And of course, many real sorcerers also dabble in the grey areas. A Psychic sorcerer, asked by his clan to provide a charm to protect its latest mercantile venture, would surely oblige them—even if he privately doubted the charm’s efficacy.
To consider a justification for why such grey magic might be more than just delusion and fakery, let’s return to the Issue of divine intervention. For whatever reason, the Pavár deities periodically manifest in the world in response to requests from their worshippers. Sometimes they will fulfil the requests, while on other occasions they will utterly extinguish the poor soul who had the temerity to disturb them. But is this extreme manifestation the only way in which the gods meddle in the affairs of lesser races? I don’t think so. Since the concepts of sin and damnation don’t exist, the worship offered to the gods is probably mostly of the “If I please my deity, he will look favourably on me” variety. Some may be motivated to worship by sheer awe—but most people, flawed humans that they are, approach worship as a form of contract. Those temple rituals which don’t employ other-planar power are, in effect, a different kind of magic. By acting in such a way as to please the deity, the priesthood hopes for a general benefit. In a way, they are attempting to obtain divine intervention, but of a rather more diffuse kind than the summoning described above. The Book of Ebon Bindings makes it clear that naming a demon on this plane may allow the demon some form of access. This same principle might then apply to the gods also. By performing a ritual, priests mollify their mighty object of worship, at the same time encouraging access to this plane for the influence of the deity. The gods are obviously beings of extraordinary mental powers, and thus are capable of exerting influence in a form other than personal intervention. However, being the fickle masters they are, such intervention would be unreliable.

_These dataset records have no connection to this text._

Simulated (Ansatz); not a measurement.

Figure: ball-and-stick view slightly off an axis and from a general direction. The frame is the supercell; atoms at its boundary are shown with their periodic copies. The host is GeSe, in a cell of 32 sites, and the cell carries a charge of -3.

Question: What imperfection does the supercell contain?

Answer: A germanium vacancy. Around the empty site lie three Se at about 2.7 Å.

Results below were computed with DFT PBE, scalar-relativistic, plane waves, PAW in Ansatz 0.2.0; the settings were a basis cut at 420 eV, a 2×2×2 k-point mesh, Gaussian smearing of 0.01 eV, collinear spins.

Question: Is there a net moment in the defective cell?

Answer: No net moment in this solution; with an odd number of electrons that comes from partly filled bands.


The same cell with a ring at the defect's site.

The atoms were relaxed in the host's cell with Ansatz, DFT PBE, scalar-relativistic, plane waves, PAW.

The same principle governs religious ritual observance all the way down from the mighty rituals of supplication to the casual blessing of a rural priestess. In The Man of Gold, western Tsolyáni touch Harsan because they believe contact with a priest of Thúmis will bring them good luck. However sceptical you may be as players and referees, you can’t deny that such belief is the reality in Tsolyánu. To be an atheist or agnostic on Tékumel is madness. In such a culture, superstition is the ruling paradigm.
I have provided some justifications for allowing ‘grey magic’ and blessings to have a rules effect (or to appear to) on the game. Another persuasion for the cynics is the well known placebo effect. If a warrior bears a charm which he believes imbues him with some of the strength of Hrugga, then he will fight with more confidence. In effect, the charm may well work simply because he believes in it.
I am not arguing that the effects of grey magic and blessings should ever be so strong as to eclipse (or even approach) other-planar magic. But in order to convey the true superstitious nature of Tsolyánu, it’s important to recognise its presence, and maybe cultivate a little belief among the players. I haven’t included any concrete rules suggestions because so many differing systems are used among Tékumel players, but it should be obvious to referees that if they ever do allow grey magic to have a rules effect, it should be weaker than the weakest other-planar magic.